The writer is a former member of the Pakistan Foreign Service.

November has not been a good month for Zardari. It started with the NRO debacle and this week, he has now been hit by the Agosta scandal. Before the month is over, the corruption cases against him will stand reopened. On top of all that, there are no overseas visits to western countries to provide respite from the monotony of life in the presidency.

Farhatullah Babar, who has the unenviable job of putting a good face on Zardari’s major and minor shenanigans, predictably dismissed the allegations of kickbacks in the submarine deal as a conspiracy. But he did not explain why a French daily should be scheming against Zardari; or who else might be behind this plot. Babar also said what everyone knows: that Zardari was not the president, prime minister or defence minister when the submarines were purchased (September 1994). What the spokesman omitted to say was that Zardari was then a federal minister in Benazir Bhutto’s second term as prime minister. More importantly, he was the country’s first husband.

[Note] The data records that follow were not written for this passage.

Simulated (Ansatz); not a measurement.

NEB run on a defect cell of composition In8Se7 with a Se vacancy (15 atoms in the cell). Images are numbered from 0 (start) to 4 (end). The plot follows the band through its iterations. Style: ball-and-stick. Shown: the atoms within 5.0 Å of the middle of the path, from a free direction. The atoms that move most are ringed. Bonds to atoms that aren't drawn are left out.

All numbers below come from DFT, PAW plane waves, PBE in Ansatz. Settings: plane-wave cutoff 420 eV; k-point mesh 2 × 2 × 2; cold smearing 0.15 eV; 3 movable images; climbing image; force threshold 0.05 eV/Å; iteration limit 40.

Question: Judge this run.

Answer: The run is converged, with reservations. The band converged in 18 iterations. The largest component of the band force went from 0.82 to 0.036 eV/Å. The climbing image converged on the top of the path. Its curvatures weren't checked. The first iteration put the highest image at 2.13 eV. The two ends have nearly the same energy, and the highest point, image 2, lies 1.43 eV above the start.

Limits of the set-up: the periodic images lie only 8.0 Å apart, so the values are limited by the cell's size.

Also, the spokesman’s claim that French President Sarkozy dismissed these reports last July is disingenuous. Sarkozy was only speaking of speculations that the bombing of French nationals in Karachi in 2002 was not carried out by Muslim extremists but was an act of retaliation by people who were supposed to receive the alleged commissions. Sarkozy did not deny that the kickbacks were paid.

The allegations made in the French daily against Zardari merit a full and transparent investigation. If the government refuses to hold such an inquiry or attempts a cover-up, these reports will only gain credibility. That would not only do further harm to Zardari’s already tainted reputation but would also damage the prime minister’s standing.

Zardari finds himself in a decisive — some would say terminal — phase of a struggle for political survival. Besides exploring other options to get out of his troubles, he has now signalled a willingness to support the repeal of the 17th Amendment. According to some reports, he might even be prepared to give up the power to appoint the army chief. But Zardari’s credibility is extremely low and in any case, there aren’t many who are prepared to bet on his remaining in office for very long.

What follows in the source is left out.